Figure 4 – Client-Side timer Fetch(B) – Fetch(A) – Theoretical Prediction

Our assumption is that the browser is functioning in a threaded mode, where the fetch of these URLs proceeds in parallel, and the operation of fetching one object does not impede the fetch of the other objects. However, for this experiment, the fetches are being performed by the user’s Flash engine, and the experimental results strongly indicate that this assumption of parallel operation by the user’s Flash engine is a flawed assumption.

There is a pointer in the slightly higher proportion of clients that take longer to fetch A in Figure 3 to conclude that some clients take longer to perform DNSSEC validation, but it is not a clear outcome from the client side timings.

If the use of a Flash engine by the client renders client-side timings in this experiment an unreliable indicator of performance, are there server-side measurements that could provide a similar view of the difference in fetch times that are imposed by the use of DNSSEC?

What does the server see in terms of the number of DNS queries to resolve each domain name. Figure 5 shows the number of queries made by clients who exclusively use DNSSEC-aware resolvers, and compares that to the number of queries used to resolve the non-DNSSEC-signed experiment.

Figure 5 – DNS query count per domain name

Slightly over 70% of the resolutions for the non-DNSSEC-signed domain name, B, complete with a single query, and 95% of resolutions are completed with two queries.

The DNSSEC-signed domain names require a minimum of three queries (A, DNSKEY and DS queries). For the validly-signed domain name 68% of all clients complete their DNS resolution within the three queries. A further 18% of clients perform the resolution function in 6 queries. It is assumed that in the majority of cases of 6 queries the original client query has timed out, and the client has launched a second query before the first query has returned a result.

The invalidly-signed domain shows three local peaks. Some 10% of clients perform 3 queries. Some 22% perform 6 queries. However, some 20% of DNS resolution operations for the invalidly-signed domain generate 20 or more queries. Clearly the consequences of an invalid DNSSEC signature is one that has the potential to significantly increase the DNS query load on the server.

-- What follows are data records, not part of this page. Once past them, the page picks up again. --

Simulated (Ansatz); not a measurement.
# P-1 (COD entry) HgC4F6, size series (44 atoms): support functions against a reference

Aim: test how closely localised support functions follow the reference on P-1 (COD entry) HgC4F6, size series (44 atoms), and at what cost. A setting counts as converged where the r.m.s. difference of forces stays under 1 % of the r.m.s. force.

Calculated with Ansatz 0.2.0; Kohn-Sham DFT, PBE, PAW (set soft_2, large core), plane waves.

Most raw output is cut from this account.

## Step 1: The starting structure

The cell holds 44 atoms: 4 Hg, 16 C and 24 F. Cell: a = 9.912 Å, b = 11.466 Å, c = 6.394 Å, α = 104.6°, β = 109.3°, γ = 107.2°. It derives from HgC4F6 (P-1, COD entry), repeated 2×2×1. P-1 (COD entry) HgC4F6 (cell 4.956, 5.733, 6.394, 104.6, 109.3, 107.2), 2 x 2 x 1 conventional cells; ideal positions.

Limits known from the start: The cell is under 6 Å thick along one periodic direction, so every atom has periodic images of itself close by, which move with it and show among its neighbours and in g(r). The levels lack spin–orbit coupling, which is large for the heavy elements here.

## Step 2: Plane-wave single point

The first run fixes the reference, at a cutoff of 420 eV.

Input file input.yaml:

We can look at the elapsed time to complete the DNS query sequence for each experiment, taking the server-side elapsed time from the receipt of the first query for each domain name to the final query, including in this case A, DNSKEY and DS RR queries. This distribution is shown in Figure 6.

The blue line is the query time for the unsigned domain name (B). 30% of the resolutions for the B URL take multiple A queries. Local peaks are visible at 1, 2, 4 and 8 seconds, indicating that some resolvers are using some form of exponential backoff on re-queries.

The red line is the A URL, where it takes three queries to complete the name resolution, and the green line is the invalid DNSSEC domain. While 2% of all resolutions for the A domain name took longer than 10 seconds, 17% of all resolutions for the C domain name (invalid DNSSEC signature) took longer than 10 seconds.

Figure 6 – DNS Resolution Time Distribution

An expansion of the initial 0.5 seconds in Figure 7 shows the effect of DNSSEC in terms of resolution time. There are local peaks at for the A domain name at 150ms, 300ms and 450ms, showing the effects of the increased DNS query count on the total resolution time.

Figure 7 – DNS Resolution Time Distribution – Initial 0.5 seconds

However, the question we are trying to answer here is to measure the increased time to resolve a DNS name when there is the additional factor of DNSSEC validation. Figure 8 shows the cumulative distribution of resolution times for the three domain names.

Figure 8 – DNS Resolution Time Distribution – Cumulative Distribution

The green line shows the additional time takes to resolve the DNS name of the C URL. For some 16% of clients that use DNSSEC-validating resolvers the name resolution time took more than 10 seconds. One half of all DNS resolution attempts by these clients take an additional 1.5 seconds.

The red line in Figure 8 shows the additional time taken by clients who use DNSSEC-validating resolvers. Some 10% of clients take 1.5 seconds longer than the single query time, and 25% of clients take an additional 0.5 seconds or longer. The detail of the first 0.5 seconds is show in Figure 9.

Figure 9 – DNS Resolution Time Distribution – Cumulative Distribution for Initial 0.5 seconds

Some 30% of clients who use DNSSEC-validating resolvers complete the DNS query set within an additional 100ms over the time taken for a single A query, and 50% of this set of clients complete the DNS query operation in 300ms as shown in the red line in Figure 9.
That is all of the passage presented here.